Here’s today’s issue; how do I monitor/capture information about query timeouts on my production server? This issue crops up from time to time and I never seem to have the time or energy to devote to it. We don’t have many problems with timeouts on our production servers, but when we do the DBA should really know about it sooner rather than later. What follows is my latest solution to this; I’ve developed an Extended Events Session to monitor timeouts and report (via email) when the threshold is reached.
What do I mean by “timeout”? Our applications use stored procedures to perform database access, so I am referring to timeout errors that are generated by the application when the timeout period has expired. By default, (using the providers that our application makes use of) this period is 30 seconds. Please note that this is NOT a SQL Server error; it’s a client-side error that occurs. So, the stored procedure executions are not generating the errors; the issue is that the application is cancelling the query before it completes.
Why do we get timeouts? There are several reasons, but what I am most concerned about in our production environment is when a stored procedure is compiled using “rarely” used parameters, resulting in a poorly performing plan for the majority of the calls to that procedure. This situation doesn’t happen very often (once every few months for us). When it does I like to review the procedure and have it re-written to avoid this situation (you can read many articles on parameter sniffing, etc. to get your fill on this topic). However, the immediate need in production is usually that 1) there are many users that cannot use a particular page in the application, and 2) I need to correct that as soon as possible. Many times the “quick fix” is to remove the offending stored procedures from cache, allowing the database engine to re-compile the proc and get a better performing plan for everyone. To do that I need to know what proc(s) are the issue at the time. I can go back after the emergency is over and review the code and re-write it to avoid this issue in the future.
In our shop there is monitoring in place from the application side that reviews all errors recorded by the application for timeout errors; it emails the web administrators to warn them. That’s all fine and dandy, however, the DBAs don’t get that notice and the errors they generate don’t contain the procedure names that were called (just the web pages). There is also database monitoring in place to capture all of the calls to the database. I recently converted this from Profiler Trace output to Extended Events (for SQL 2014) and it works great, but I capture this information into *.xed files and load summary information (the next day) into my DBA database for analyzing after-the fact. So this doesn’t really help me solve a “fix it now” production problem.

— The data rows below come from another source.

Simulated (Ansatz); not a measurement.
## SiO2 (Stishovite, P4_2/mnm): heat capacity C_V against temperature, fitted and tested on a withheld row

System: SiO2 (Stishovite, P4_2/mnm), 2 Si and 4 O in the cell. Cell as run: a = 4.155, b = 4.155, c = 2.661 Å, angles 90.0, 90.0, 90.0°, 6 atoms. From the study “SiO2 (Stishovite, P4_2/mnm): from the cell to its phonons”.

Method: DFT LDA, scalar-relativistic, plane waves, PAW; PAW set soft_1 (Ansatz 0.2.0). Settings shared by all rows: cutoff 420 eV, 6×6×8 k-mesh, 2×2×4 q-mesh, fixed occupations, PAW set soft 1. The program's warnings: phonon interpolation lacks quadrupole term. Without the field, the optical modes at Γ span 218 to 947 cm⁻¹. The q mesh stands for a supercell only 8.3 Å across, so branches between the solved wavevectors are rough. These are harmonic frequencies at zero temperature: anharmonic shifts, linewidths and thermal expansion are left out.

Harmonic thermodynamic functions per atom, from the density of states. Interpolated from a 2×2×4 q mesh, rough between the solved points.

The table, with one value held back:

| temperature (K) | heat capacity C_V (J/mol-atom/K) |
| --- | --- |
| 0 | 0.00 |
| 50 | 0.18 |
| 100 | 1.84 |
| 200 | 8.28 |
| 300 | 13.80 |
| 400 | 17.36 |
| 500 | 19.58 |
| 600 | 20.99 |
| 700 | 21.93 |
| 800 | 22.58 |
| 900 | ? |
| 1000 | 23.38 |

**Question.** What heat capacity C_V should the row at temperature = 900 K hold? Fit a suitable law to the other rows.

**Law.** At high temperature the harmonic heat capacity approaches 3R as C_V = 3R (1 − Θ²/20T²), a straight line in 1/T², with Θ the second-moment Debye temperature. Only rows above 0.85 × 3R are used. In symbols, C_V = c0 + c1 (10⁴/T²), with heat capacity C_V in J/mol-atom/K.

As fate would have it this issue happened again this week. Since I now have an Extended Events Session running I quickly clicked on “Watch Live Data” in SSMS for my session…ok…lots of data scrolling past…then it hit me; I can filter the data in the events for a duration greater than 30 seconds (actually I used 29 seconds), and EUREKA! I found my offending stored procedures! The events have the object name (i.e. procedure name) as part of the XML data, so I grabbed the names (I think there were a couple that day) and freed the stored procedure cache for those procs. Instantly my users were much happier.
So the emergency was over…but it took my web administrators 4 hours to notify me of a problem, and it took me another bit of time (it seemed like hours but was only minutes) to find the stored procedure names that were the problem and fix the issue.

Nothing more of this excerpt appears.